Cutting the EPA’s Budget Could Save American Consumers and Businesses Hundred of Billions of Dollars

The budget blueprint for President Donald Trump's first budget and released by the Of
AP/Jon Elswick

While President Donald Trump’s proposed budget cuts just $2.6 billion from the budget of the Environmental Protection Agency, the benefits for the American economy will likely be much larger.

The biggest economic benefits from Trump’s EPA budget would come from the complete elimination of funding for implementing the “Clean Power Plan,” the Obama administration’s scheme to cut carbon dioxide emissions from the electricity generating sector. The plan would have cost consumers hundreds of billions of dollars in increased energy costs and inflicted even further damage on America’s coal mining sector.

Estimates of the costs of the Clean Power Plan vary, with the EPA itself claiming it would cost virtually nothing while industry estimates say it would cost consumers as much as $214 billion in higher energy costs by 2030. Energy Ventures Analysis, a consultant group that receives much of its income from the energy industry, has said that replacing otherwise perfectly good electricity generating capacity with Clean Power Plan compliant capacity would cost as much as $64 billion.

But even if the costs are smaller, stopping the Clean Power Plan will mean consumers have more money to spend, save and invest in America’s growing economy. And billions of dollars that would have gone to replace existing power generating facilities, can be invested in expansionary economic activity.

Defunding the Clean Power Plan puts into action the idea of “deconstructing the administrative state.” The Clean Power Plan’s demands for a radical reshaping of America’s power industry weren’t included in any legislation passed by Congress or signed by the President. They were the creation of career bureaucrats and Obama administration political appointees.

The Supreme Court went so far as to issue a stay of the plan pending judicial review, blocking the EPA from implementing the scheme pending judicial review. The U.S. Court of Appeals for the District of Columbia Circuit heard arguments over challenges to the plan in September of 2016.
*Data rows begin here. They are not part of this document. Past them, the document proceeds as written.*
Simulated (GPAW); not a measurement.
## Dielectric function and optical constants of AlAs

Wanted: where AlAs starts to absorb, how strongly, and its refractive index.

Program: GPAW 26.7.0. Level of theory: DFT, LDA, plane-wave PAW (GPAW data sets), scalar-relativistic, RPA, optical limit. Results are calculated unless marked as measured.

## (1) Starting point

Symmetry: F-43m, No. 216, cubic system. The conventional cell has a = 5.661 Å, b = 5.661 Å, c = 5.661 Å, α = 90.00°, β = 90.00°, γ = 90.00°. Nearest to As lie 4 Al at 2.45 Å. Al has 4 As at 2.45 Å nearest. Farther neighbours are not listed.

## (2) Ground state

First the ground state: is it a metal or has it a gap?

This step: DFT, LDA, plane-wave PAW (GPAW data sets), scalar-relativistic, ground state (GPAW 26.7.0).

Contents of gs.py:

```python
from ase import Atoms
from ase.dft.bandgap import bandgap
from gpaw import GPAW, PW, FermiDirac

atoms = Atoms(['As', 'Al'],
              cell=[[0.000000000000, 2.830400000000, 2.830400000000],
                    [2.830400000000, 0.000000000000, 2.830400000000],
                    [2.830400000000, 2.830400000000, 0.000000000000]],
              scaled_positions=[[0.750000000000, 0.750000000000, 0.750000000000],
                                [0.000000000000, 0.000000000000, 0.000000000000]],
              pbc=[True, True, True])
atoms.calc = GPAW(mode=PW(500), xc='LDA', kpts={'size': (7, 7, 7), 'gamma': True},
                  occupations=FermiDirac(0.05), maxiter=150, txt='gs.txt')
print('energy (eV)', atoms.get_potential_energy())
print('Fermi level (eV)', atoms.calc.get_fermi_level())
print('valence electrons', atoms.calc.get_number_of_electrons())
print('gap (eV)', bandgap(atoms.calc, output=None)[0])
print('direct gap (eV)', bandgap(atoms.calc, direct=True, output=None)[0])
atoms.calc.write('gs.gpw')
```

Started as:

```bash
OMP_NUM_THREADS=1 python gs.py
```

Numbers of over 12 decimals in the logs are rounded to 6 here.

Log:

Cutting the EPA staff by 20% may also benefit the American economy if it forces the EPA to backdown from its aggressive regulatory and enforcement agenda. Last year, The American Action Forum, a center-right policy Institute, estimated that EPA now imposes nearly 200 million hours of paperwork to comply with its regulations. It estimated that it would take more than 94,000 employees working full-time to complete one year of EPA paperwork.

“The agency’s burden has surged 23 percent since 2009 and 34 percent since 2002,” the American Action Forum reported.